By John Paul Rathbone (*) - The Financial Times Latin American editor, economist and knowledgeable of Argentina has written a column on the current situation in Argentina and the mystery surrounding the death of special prosecutor Alberto Nisman
Truth can be stranger than fiction. Ever since Alberto Nisman was found dead in his Buenos Aires apartment, Argentina — or, more precisely, the government of Cristina Fernandez — has proved the wisdom of the proverb. You could not make this story up.
Three weeks ago, Nisman was preparing for the defining moment of his career. On January 19, the 51-year old prosecutor was set to accuse the president of covering up Iran’s alleged role in Argentina’s worst terrorist attack: a 1994 bombing that killed 85 people. A few hours before the congressional hearing, Nisman’s mother found her son lying in a pool of blood.
At first, Ms Fernandez suggested Nisman’s death was suicide. Then, in a rambling Facebook post, she suggested it was a murder, at the hand of rogue spies wanting to discredit her.
“In Argentina . . . every day you have to explain the obvious and the simple,” she wrote wearily, adding: “in Argentina, like everywhere, not everything is what it seems”. Few leaders can match such sarcasm.

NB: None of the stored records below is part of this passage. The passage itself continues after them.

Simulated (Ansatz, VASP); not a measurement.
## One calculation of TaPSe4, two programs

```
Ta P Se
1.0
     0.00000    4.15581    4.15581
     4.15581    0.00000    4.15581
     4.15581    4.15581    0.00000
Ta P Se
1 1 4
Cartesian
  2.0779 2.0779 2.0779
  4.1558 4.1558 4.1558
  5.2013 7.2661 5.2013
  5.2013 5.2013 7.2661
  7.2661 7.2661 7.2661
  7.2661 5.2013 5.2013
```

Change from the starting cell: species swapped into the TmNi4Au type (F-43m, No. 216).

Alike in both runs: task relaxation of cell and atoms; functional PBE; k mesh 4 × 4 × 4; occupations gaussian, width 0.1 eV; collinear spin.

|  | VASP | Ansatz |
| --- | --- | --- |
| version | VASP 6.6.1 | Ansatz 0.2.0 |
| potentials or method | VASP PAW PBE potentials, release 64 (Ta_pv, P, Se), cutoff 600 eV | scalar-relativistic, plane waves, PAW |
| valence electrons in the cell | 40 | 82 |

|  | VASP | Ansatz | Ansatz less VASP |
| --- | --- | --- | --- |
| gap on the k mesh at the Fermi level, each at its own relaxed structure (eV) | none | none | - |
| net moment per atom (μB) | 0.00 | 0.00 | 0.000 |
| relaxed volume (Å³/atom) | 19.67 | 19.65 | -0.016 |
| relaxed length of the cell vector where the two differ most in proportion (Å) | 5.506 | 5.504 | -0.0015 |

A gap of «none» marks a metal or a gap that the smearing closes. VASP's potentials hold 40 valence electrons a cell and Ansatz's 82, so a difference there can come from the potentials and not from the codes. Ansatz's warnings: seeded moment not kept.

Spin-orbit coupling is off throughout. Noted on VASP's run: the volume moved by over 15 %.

Conspiracy theories are thickening. Officials blame “dark interests”. Yet most of the conspiracy theories are fed by the state itself.
On Sunday, Clarin, a newspaper that has clashed repeatedly with the president, reported that Nisman had also drafted a warrant for her arrest. The government rubbished the report and, on television, the cabinet chief ripped it up. The next day, it transpired the article was true: a draft of the warrant was found in Nisman’s garbage.
Argentines remain understandably suspicious of their intelligence services, which are little changed since the military dictatorship ended in 1983. That means Ms Fernandez’s idea that rogue spies planned Nisman’s death is not entirely implausible. Yet that does not make Ms Fernandez a credible reformer of Argentina’s spy services, the mantle she claimed in an hour-long television broadcast on January 26.
After all, long experience has also made Argentines wary of government lies — over almost everything, but particularly corruption and inflation. The government, acting as if it is holier than Mother Teresa, has always batted away such allegations.
But now, trapped by its own mistakes, it can no longer disguise reality with words. Nobody suggests Ms Fernandez orchestrated Nisman’s death. But her government’s actions suggest that it is scared and perhaps hiding something too. Ms Fernandez’s behavior has not helped. She is yet to offer condolences to Nisman’s family. On Wednesday, on a trip to China, she also mocked her hosts' accents by swapping l’s for r’s, remarking that humor was the best reaction to slurs.
Now the spotlight is on Argentina’s judiciary. It is slow, inefficient, perhaps corrupt, but still enjoys silos of competence and legal expertise. Indeed, its independence is one reason why Argentina is not as messed up as Venezuela, despite Ms Fernandez’s best efforts to control it (she is a lawyer).
Two years ago, for example, Ms Fernandez proposed a reform that would have seen the panel that chooses Argentine judges selected by popular vote. This would supposedly “democratize” the legal system. In reality, it would have put it in thrall to ruling politicians. In the end, the courts threw out the initiative, as they did a government-sponsored accord with Tehran over the 1994 terrorist attack.
One does not have to look far for reasons why Ms Fernández might want to stack the judiciary in her favor. Her personal wealth has grown exponentially since she and her deceased husband came to power in 2003. In 2013, according to the latest filing, her wealth grew 15% to 6.6m dollars. But her presidency ends this year, she cannot seek re-election and, stripped of immunity, that could leave her legally exposed. Ms Fernández’s actions give critics further cause for suspicion.
One solution now might be to bring in a credible team of independent experts to investigate Nisman’s death — and the 1994 bombing too. Mexico brought in Argentine forensic experts to investigate the death of 43 students this year. Similarly, a UN-backed commission investigated the mysterious death of a Guatemalan judge in 2009. Buenos Aires has not made a similar move.
The result is a murder conspiracy that nobody believes will ever be properly solved because of the complicity of so many sectors: the state, the presidency, the judiciary, Congress and the intelligence services. The story exemplifies that notion that Argentina, 32 years after the demise of the military junta, remains at best a flawed democracy and at worst a rogue state.
(*) John Paul Rathbone was born in New York and raised in England. Currently the Financial Times‘ Latin American editor, and a former editor of the FT’s prestigious “Lex” column, he is a graduate of Oxford and Columbia Universities, and has worked as an economist at the World Bank, and as a journalist. His articles have appeared in many publications including The Wall Street Journal, Britain’s Sunday Telegraph, Colombia’s El Espectador, and Esquire magazine, where he was business columnist from 2002-2003. He lives in London and is author of The Sugar King of Havana;The Rise and Fall of Julio Lobo, Cuba’s Last Tycoon.